UnaryOp Type

Defines a new op implementing a unary function and its derivatives. Instances of this class are used with the Tensor.Op method to define a new differentiable tensor function that supports forward, reverse, and nested differentiation.

This type represents the most generic definition of a new op representing a unary function, allowing the specification of: (1) the RawTensor operation, (2) the derivative propagation rule for the forward differentiation mode and (3) the derivative propagation rule for the reverse differentiation mode.

In general, if you are implementing a simple elementwise op, you should prefer using the UnaryOpElementwise type, which is much simpler to use.

Example

 { new UnaryOp("transpose") with
     member _.fRaw(a) = a.TransposeT2()
     member _.ad_dfda(a,ad,f) = ad.transpose()
     member _.fd_dfda(a,f,fd) = fd.transpose()
 }

Constructors

Constructor Description

UnaryOp(name)

Full Usage: UnaryOp(name)

Parameters:
    name : string

Returns: UnaryOp
name : string
Returns: UnaryOp

Instance members

Instance member Description

this.ad_dfda (a, ad, f)

Full Usage: this.ad_dfda (a, ad, f)

Parameters:
    a : Tensor - The argument \( a \).
    ad : Tensor - The argument's derivative \( \frac{\partial a}{\partial x} \).
    f : Tensor - The function's pre-computed primal evaluation result \( f(a) \), which can be one of the terms involved in the derivative computation (e.g., the derivative of the exponential function) and be used without the need to recompute it.

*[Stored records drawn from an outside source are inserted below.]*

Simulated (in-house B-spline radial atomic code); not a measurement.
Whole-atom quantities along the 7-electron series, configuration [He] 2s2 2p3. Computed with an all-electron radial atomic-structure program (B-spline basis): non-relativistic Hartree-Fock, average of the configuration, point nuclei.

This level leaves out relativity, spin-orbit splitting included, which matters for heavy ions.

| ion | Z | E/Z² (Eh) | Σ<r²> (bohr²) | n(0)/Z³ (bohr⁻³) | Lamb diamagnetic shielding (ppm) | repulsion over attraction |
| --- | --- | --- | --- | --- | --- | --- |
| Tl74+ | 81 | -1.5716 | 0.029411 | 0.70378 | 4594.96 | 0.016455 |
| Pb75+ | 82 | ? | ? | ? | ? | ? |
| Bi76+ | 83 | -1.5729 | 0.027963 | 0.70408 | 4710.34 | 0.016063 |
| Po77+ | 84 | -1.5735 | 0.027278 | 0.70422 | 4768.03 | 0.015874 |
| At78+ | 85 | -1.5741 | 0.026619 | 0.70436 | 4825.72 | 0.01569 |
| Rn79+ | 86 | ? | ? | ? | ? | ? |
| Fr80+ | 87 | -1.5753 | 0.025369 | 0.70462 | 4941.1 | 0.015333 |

Returns: Tensor The tensor corresponding to \( \frac{\partial f(a)}{\partial x} = \frac{\partial a}{\partial x} \frac{\partial f(a)}{\partial a} \).
Modifiers: abstract

Derivative propagation rule for forward differentiation mode. This represents the derivative of \( f(a) \) with respect a value \( x \) earlier in the computation graph than the function's argument \( a \). In other words, it computes \( \frac{\partial f(a)}{\partial x} = \frac{\partial a}{\partial x} \frac{\partial f(a)}{\partial a} \).

a : Tensor

The argument \( a \).

ad : Tensor

The argument's derivative \( \frac{\partial a}{\partial x} \).

f : Tensor

The function's pre-computed primal evaluation result \( f(a) \), which can be one of the terms involved in the derivative computation (e.g., the derivative of the exponential function) and be used without the need to recompute it.

Returns: Tensor

The tensor corresponding to \( \frac{\partial f(a)}{\partial x} = \frac{\partial a}{\partial x} \frac{\partial f(a)}{\partial a} \).

this.fRaw a

Full Usage: this.fRaw a

Parameters:
Returns: RawTensor The function's value \( f(a) \).
Modifiers: abstract

RawTensor operation \( f(a) \) performing the op.

a : RawTensor

The argument \( a \).

Returns: RawTensor

The function's value \( f(a) \).

this.fd_dfda (a, f, fd)

Full Usage: this.fd_dfda (a, f, fd)

Parameters:
    a : Tensor - The argument \( a \).
    f : Tensor - The function's pre-computed primal evaluation result \( f(a) \), which can be one of the terms involved in the derivative computation (e.g., the derivative of the exponential function) and be used without the need to recompute it.
    fd : Tensor - The derivative with respect to the function's output \( \frac{\partial y}{\partial f(a)} \).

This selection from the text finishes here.